The Coefficient of Determination

The variable $\mathbf{r^2}$ is called the coefficient of determination and is the square of the correlation coefficient, but is usually stated as a percent, rather than in decimal form. It has an interpretation in the context of the data:

• r², when expressed as a percent, represents the percent of variation in the dependent (predicted) variable y that can be explained by variation in the independent (explanatory) variable x using the regression (best-fit) line.
• 1 – r², when expressed as a percentage, represents the percent of variation in y that is NOT explained by variation in x using the regression line. This can be seen as the scattering of the observed data points about the regression line.

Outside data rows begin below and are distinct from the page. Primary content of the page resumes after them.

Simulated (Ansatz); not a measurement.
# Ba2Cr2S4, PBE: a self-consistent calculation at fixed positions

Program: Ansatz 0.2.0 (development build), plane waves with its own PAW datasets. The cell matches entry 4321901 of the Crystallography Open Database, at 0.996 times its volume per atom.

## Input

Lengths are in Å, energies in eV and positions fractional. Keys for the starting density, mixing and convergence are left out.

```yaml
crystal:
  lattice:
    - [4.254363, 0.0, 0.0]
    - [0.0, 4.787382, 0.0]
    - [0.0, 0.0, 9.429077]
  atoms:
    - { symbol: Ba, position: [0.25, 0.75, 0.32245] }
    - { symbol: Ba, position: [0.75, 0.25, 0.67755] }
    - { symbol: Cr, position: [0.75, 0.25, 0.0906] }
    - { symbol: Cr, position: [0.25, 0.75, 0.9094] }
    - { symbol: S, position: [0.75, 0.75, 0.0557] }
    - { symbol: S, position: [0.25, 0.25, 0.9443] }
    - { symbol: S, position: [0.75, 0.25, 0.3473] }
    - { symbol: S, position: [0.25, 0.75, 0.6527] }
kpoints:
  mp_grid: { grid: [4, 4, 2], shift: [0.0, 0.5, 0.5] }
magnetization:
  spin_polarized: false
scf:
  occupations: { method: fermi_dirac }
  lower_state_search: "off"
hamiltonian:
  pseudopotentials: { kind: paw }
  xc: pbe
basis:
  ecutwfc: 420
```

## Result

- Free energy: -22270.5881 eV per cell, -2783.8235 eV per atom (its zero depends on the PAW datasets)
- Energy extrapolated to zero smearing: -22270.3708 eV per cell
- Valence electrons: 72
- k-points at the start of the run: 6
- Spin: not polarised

Consider the example (example 2 aka the Third Exam vs Final Exam Example) introduced in the previous section:

• The line of best fit is $\displaystyle\hat{{y}}=-{173.51}+{4.83}{x}$
• The correlation coefficient is r = 0.6631
• The coefficient of determination is r² = 0.66312 = 0.4397
• Interpretation of r² in the context of this example:
• Approximately 44% of the variation (0.4397 is approximately 0.44) in the final-exam grades can be explained by the variation in the grades on the third exam using the best-fit regression line.
• Therefore, approximately 56% of the variation (1 – 0.44 = 0.56) in the final exam grades can NOT be explained by the variation in the grades on the third exam using the best-fit regression line. (This is seen as the scattering of the points about the line).